Events, Stream Segments and Auto Scaling¶
As mentioned earlier in this section, that an Event is written into one of the Stream Segments. By considering Auto Scaling, Stream Segments performs bucketing of Events based on Routing Key and time. It is obvious that, at any given time, Events published to a Stream with a given value of Routing Key will appear in the same Stream Segment.
It is also worth emphasizing that Events are written only on the active Stream Segments. Stream Segments that are sealed do not accept writes. In the figure above, at time now, only Stream Segments 3, 6 and 4 are active and the entire key space is covered between those three Stream Segments.
Stream Segments and Reader Groups¶
Stream Segments play a major role in understanding the way Reader Groups work.
Pravega assigns zero or more Stream Segments to each Reader in a Reader Group. Pravega tries to balances the number of Stream Segments assigned to each Reader. In the figure above, Reader B1 reads from two Stream Segments (Segment 0 and Segment 3), while the other Reader Group (Reader B2, Reader B3) have only only one Stream Segment to read from. Pravega makes sure that each Stream Segment is read exactly by one Reader in any Reader Group configured with that Stream. Irrespective of Readers being added to the Reader Group or removed from the Reader Group due to crash, Pravega reassigns Stream Segments to maintain balance among the Readers.

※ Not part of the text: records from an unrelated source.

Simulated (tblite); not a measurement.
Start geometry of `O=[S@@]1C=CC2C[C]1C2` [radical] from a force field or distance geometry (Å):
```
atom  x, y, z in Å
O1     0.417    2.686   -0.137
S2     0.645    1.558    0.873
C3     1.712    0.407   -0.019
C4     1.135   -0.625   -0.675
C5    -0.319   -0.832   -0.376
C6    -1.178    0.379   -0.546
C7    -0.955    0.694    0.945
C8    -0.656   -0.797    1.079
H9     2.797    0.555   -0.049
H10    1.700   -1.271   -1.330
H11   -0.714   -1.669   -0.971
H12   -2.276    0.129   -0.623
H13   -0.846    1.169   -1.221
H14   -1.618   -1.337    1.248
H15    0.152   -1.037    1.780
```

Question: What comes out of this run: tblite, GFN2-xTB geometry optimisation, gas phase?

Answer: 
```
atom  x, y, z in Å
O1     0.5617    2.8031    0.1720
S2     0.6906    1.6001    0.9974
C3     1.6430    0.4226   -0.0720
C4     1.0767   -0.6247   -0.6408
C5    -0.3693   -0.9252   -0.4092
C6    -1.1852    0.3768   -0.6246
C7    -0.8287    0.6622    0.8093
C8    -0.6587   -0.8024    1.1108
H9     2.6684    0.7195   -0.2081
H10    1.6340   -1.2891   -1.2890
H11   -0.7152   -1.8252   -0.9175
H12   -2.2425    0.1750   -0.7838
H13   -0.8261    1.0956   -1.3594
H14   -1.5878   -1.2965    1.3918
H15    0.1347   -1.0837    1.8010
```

The number of Stream Segments in a Stream determines the upper bound of parallelism of readers within a Reader Group. If there are more Stream Segments, different Reader Groups and many parallel sets of Readers can effectively consume the Stream. In the above figure, Stream 1 has four Stream Segments. The largest effective Reader Group would contain four Readers. Reader Group B in the above figure is not quite optimal. If one more Reader was added to the Reader Group, each Reader would have one Stream Segment to process, thus maximizing read parallelism. However, the number of Readers in the Reader Group increases beyond 4, at least one of the Readers will not be assigned a Stream Segment.
If Stream 1 in the figure above experienced a Scale-Down event, by reducing the number of Stream Segments to three, then the Reader Group B will have an ideal number of Readers.
The number of Stream Segments change over time by using the Pravega's Auto Scaling feature as we discussed in the Auto Scaling section. The size of any Stream is determined by the storage capacity of the Pravega cluster. More Streams can be obtained by increasing the storage of the Pravega cluster.
Applications can react to changes in the number of Stream Segments in a Stream by adjusting the number of Readers within a Reader Group to maintain optimal read parallelism. As a cool use case, Pravega may allow Flink to increase or decrease the number of task instances that are processing a Stream in parallel.
Ordering Guarantees¶
A Stream comprises a set of Segments that can change over time. Segments that overlap in their area of key space have a defined order.
An Event written to a Stream is written to a single Stream Segment, and is ordered with respect to the Events of that Stream Segment. The existence and position of an Event within a Stream Segment is strongly consistent.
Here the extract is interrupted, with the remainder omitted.